I am in Kansas now, like some through-the-looking-glass Dorothy, where left is right, and I know this isn’t home but my fleeting, exhausting, ruthless and wind-blown fairy tale, and soon an airplane-shaped tornado will carry back home the little old me, just the same as I was and yet not the same. Because I’ve been taken to Kansas on the wings of its wind, and now my skin is sun-burned and my heart is forever wind-blown, and part of it flies over the Great Plains, God only knows where. On the Kansas wind.
My purpose here has been to help some Dominican Sisters run a summer day camp for 8-11-year-old children on their farm. I’ve been here just more than a week, and I’ll be nearby one week more, but I came to spend one week working and one week praying in silent retreat, and today is the time to change from one to the next. So tomorrow I’ll be leaving the farm that has become Kansas to me and going to Great Bend, where Kansas is different, I don’t know yet how.
I don’t want to analyze this time or this place. Maybe not yet. I want to tell you — a few things only. And I want to show you a few things. They are images stilled with my cell phone camera — a hint of a world I cannot capture, cannot explain, cannot deliver. I cannot turn the wind in your direction and ask it to bring you the breath of Kansas. So I bring you this:
The space. You cannot envision the space of the Great Plains unless you have been here — not even if you are a sailor. The ocean’s vastness is different, framed by the softened horizons where the sky and the sea merge with each other in an embrace of haze. The planet on the water is round. Not here. You don’t understand the flatness of land until you come here and step onto it and trace it with your eyes all the way to the line of horizon so frighteningly sharp that it seems to have been cut with an enormous, gnostic razor of some mad demiurge. At night, do not be deceived by the few lonely lights just because you can see them: they may be many, many miles away along the flat land, on the receding line.
The skies. The dome whole, uninterrupted by hills or skylines, it takes my breath away with its very size, that it isn’t falling upon the ground but levitates above us, just so blue — with what streaks of cloud God has graced us on this day. Sometimes none. Sometimes — about the sunset or in the early morning — a banquet of shades so spectacular that only tears and whispers can do it justice.

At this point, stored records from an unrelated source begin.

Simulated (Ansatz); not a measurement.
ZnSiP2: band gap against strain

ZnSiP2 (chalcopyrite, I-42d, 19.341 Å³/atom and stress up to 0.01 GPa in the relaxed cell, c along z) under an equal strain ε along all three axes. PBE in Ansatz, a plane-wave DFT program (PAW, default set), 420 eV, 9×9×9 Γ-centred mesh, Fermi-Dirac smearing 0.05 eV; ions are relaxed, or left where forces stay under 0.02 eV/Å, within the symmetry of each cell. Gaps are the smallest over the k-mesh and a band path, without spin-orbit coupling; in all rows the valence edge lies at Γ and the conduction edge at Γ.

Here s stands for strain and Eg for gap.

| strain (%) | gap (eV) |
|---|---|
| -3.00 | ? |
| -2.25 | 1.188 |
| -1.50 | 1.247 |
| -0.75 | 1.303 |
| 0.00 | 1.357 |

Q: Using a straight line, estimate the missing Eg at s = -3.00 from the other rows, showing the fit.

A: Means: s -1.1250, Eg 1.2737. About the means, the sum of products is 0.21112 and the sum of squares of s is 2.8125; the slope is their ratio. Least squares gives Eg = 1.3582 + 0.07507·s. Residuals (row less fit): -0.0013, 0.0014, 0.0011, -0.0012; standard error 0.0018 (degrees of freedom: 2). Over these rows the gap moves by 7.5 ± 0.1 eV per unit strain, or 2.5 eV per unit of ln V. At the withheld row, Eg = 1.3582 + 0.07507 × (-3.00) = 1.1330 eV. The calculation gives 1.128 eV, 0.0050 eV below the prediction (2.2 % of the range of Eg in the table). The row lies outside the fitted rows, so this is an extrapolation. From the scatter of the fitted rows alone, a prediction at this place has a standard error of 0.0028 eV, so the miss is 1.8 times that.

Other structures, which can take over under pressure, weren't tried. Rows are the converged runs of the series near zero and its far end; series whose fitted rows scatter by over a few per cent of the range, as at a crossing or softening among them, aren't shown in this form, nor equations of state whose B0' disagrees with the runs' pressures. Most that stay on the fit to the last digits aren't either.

It is all laid out above there for us, here in Kansas. Every tree that grows here is planted by someone. For some purpose: to give shade, to break the wind… And watered. If you’re close to one, just turn the other way, and chances are, you’ll face the vastness of wheat fields or pastures, rows of turned-over soil.
This is the cultivated prairie, where buffalo used to roam in uncounted herds and Plains Indian foot hunters made their rounds behind them, where now artesian wells drilled by weathered descendants of European agrarians feed the endless fields of crops and flocks of animals that would wither and die in a day without this man-made relief under the nuclear blaze of the sun.
And the wind. Oh, the Kansas wind… It’s not like any other I’ve known.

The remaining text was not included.